26.  What is the length of time necessary for students to learn BICS (Basic Interpersonal Communication Skills) and CALP (Cognitive Academic Language Proficiency)? What is the length of time for the "Silent Period"?

Basic Interpersonal Communication Skills (the language of social interactions, the survival language of everyday common conversations, the language to show respect, to express social rankings and politeness , the non-verbal language of the culture, etc.) need to be learned throughout our entire lives!!! The Cognitive-Academic Language of the content areas needs to be mastered and updated throughout our entire lives as new discoveries, new processes, new happenings continue to expand this type of language through time.

BICS, however, is NOT a prerequisite to CALP. Both types of language need to be mastered to function successfully in a new language and a new culture, just like L1-BICS and L1-CALP need to be mastered to function successfully within the L1 culture and primary language.

BICS and CALP must be taught by both, English-As-A-Second Language (ESL)/English Language Development (ELD) teachers, and content area teachers in Specially Designed Academic Instruction in English (SDAIE) classes. Both teachers must cooperate in planning their lessons. For example, the SDAIE teacher may give to the ESL/ELD teacher a list of the most frequently used commands and routines in the content area classes. The ESL/ELD teacher may wish to introduce this BICS language in (h)is/er first few lessons. Similarly, the SDAIE teacher may provide for the ESL/ELD teacher the necessary visuals and vocabulary to prepare students for the CALP language needed to succeed in the content area classes.

Both teachers, the ESL/ELD and the SDAIE teachers, in their respective classrooms may model and demonstrate both BICS and CALP throughout their lessons. Both teachers are responsible for developing in ALL students both types of language –BICS and CALP.

The "Silent Period" refers to the time that any student, but especially ELL’s, spend in the Pre-Production stage of language acquisition. During the Silent Period, the student has not developed enough active vocabulary and oral language to participate verbally in the lesson. The student understands, passively understands, what the teacher is saying, especially if the teacher provides for active learning opportunities where students can PERFORM a non-verbal action to demonstrate understanding.

All students, but especially ELL’s, revert to the "Silent Period" every time a new concept (CALP) is introduced and the student has not mastered the language to function verbally throughout the lesson.

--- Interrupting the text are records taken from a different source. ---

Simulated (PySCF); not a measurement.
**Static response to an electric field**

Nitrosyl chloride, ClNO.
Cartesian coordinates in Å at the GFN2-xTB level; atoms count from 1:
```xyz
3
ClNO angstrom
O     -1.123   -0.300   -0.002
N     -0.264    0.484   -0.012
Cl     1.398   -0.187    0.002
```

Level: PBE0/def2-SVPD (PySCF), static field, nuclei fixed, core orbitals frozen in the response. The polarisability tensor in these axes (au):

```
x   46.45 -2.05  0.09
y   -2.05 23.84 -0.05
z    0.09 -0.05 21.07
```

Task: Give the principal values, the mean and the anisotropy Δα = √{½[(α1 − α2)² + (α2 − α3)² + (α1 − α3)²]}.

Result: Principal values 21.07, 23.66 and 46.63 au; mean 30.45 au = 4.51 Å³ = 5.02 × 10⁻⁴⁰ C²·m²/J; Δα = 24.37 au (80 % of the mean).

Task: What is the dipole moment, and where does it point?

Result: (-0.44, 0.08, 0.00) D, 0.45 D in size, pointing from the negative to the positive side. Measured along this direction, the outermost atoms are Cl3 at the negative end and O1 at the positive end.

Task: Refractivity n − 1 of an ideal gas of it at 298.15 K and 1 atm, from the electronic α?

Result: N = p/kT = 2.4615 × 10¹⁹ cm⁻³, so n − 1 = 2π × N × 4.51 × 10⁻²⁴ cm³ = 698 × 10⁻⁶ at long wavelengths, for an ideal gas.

How long is the "Silent Period"? NOT VERY LONG if the teacher plans instructional activities that, FIRST, allow students to demonstrate understanding through non-verbal actions. With successful participation through actions, ALL students, but especially ELL’s, build confidence in their newly acquired understanding and begin to participate actively, responding with one-word answers or simple phrases and very short sentences. For that lesson, for that topic or concept, the Silent Period has ended. But it will re-occur the following day if a new concept is presented by the teacher.

 

 


For more in-depth information, classroom demonstrations, and "coaching" of new and/or experienced teachers, Dr. CARMEN SANCHEZ SADEK offers:

1. Cognitive - Academic Language and Vocabulary Development
2. Cross Cultural Diversity - Multicultural Strategies
3. Effective Instruction for English Learners (L.E.P. students) Parts 1, 2, 3, 4
4. Promoting Academic Success in Language Minority Students
5. Cognitive - Academic Language and Vocabulary Development
6. Oral Language / Literacy Skills / Higher Order Thinking Skills
7. 50/50 Dual Language Programs: design, planning and implementation
8. The Structure of English / The Structure of Spanish
9. Transition: Introduction to English Reading

Web Site Programs for Teachers: Numbers 1, 5, 7, 8, and 9.
Web Site Programs for
Paraprofessionals: Number 3.
Web Site Programs for
New Teachers:
Enhanced Cultural Sensitivity - The Challenge of Students Diversity
Identifying / Responding to Students' Language Needs
Phonemic Awareness: Teaching English phonics to L.E.P. students
Relationship Between Reading, Writing and Spelling
Improving Reading Performance -- Building Oral Language Skills)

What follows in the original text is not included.